Many people's jobs will be impacted by the need to meet the UK’s net zero target. These changes will be felt far beyond people directly employed in the extraction and refining of fossil fuels. Energy-intensive industries and sectors such as farming and transport will be particularly affected.

The challenge then is how to talk about these changes without it sounding like a threat to people who work in these industries.

The concept of a ‘just transition’ - where workers and communities affected by the move to a low-carbon economy are supported through a managed transition into different roles - has become an increasingly prominent way of addressing these concerns. But just transition is a phrase rarely used outside the political and technical literature, or by the people who are likely to be most closely involved and affected.

Communicating about just transition, for example, means accounting for the symbolic as well as the material necessities provided by work. Whilst anxieties about loss of income are of course high on the list of concerns, when it comes to communicating just transition it is important to recognise that work is also about identity. Effective communications means participating in a dialogue based on mutual respect and understanding of the needs of the audience, and what change will mean for people’s lives.

Climate Outreach’s new report provides guidance on how best to communicate just transition with people who work in energy-intensive industries and the communities they support.

It synthesises a rapid literature review, the results of interviews with union leaders - led by the New Economics Foundation - and existing Climate Outreach knowledge on climate communications and experience of engaging with different communities on this topic.

This report is exploratory, as to date no work has been done to test just transition narratives with different audiences. But its guidance offers important advice for anyone involved in communicating just transition.

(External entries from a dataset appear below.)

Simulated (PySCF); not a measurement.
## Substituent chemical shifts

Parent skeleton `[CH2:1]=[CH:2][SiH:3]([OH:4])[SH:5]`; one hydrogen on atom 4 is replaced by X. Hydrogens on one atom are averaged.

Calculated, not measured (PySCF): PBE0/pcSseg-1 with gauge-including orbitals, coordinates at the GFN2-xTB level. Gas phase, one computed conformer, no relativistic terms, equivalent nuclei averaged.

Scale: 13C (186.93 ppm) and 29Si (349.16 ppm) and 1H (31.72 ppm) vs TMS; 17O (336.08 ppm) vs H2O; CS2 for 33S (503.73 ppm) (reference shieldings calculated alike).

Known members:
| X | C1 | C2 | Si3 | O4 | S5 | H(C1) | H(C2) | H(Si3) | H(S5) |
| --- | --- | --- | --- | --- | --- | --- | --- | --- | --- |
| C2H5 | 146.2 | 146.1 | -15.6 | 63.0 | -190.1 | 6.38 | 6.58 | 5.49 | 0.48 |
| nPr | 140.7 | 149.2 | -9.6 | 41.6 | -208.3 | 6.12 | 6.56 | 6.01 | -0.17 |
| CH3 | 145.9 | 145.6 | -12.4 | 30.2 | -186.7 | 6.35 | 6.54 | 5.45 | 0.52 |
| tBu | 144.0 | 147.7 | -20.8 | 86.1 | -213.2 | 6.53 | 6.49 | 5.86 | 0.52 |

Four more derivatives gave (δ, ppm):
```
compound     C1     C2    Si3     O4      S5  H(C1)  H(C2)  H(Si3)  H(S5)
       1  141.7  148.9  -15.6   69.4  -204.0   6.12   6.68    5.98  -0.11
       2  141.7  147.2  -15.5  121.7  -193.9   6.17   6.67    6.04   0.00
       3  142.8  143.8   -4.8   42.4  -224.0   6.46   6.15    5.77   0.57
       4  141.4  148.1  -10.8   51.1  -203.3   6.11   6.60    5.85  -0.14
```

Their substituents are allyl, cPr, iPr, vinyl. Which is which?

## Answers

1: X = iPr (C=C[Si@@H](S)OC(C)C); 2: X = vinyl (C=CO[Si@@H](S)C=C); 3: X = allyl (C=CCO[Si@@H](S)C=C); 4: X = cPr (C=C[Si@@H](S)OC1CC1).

It includes 10 points of communication guidance, including the three below:

  • The imagery and language used in just transition communication needs to draw on the identity of the audience.
  • Simplistic, utopian statements about a shift to a world of green jobs are unlikely to go down well with non-left audiences. In contrast, honesty about the nature of the challenge is likely to be far more effective.
  • It is important to recognise that workers in extractive industries often work under dirty and dangerous conditions, and have done so for all of our benefit. Messages should stress that the people of the UK are grateful for the benefits and prosperity created by their hard work.

While much more research is needed to develop a coherent and effective just transition communications strategy, the findings in this report provide a strong steer for everyone involved in building support for a just transition.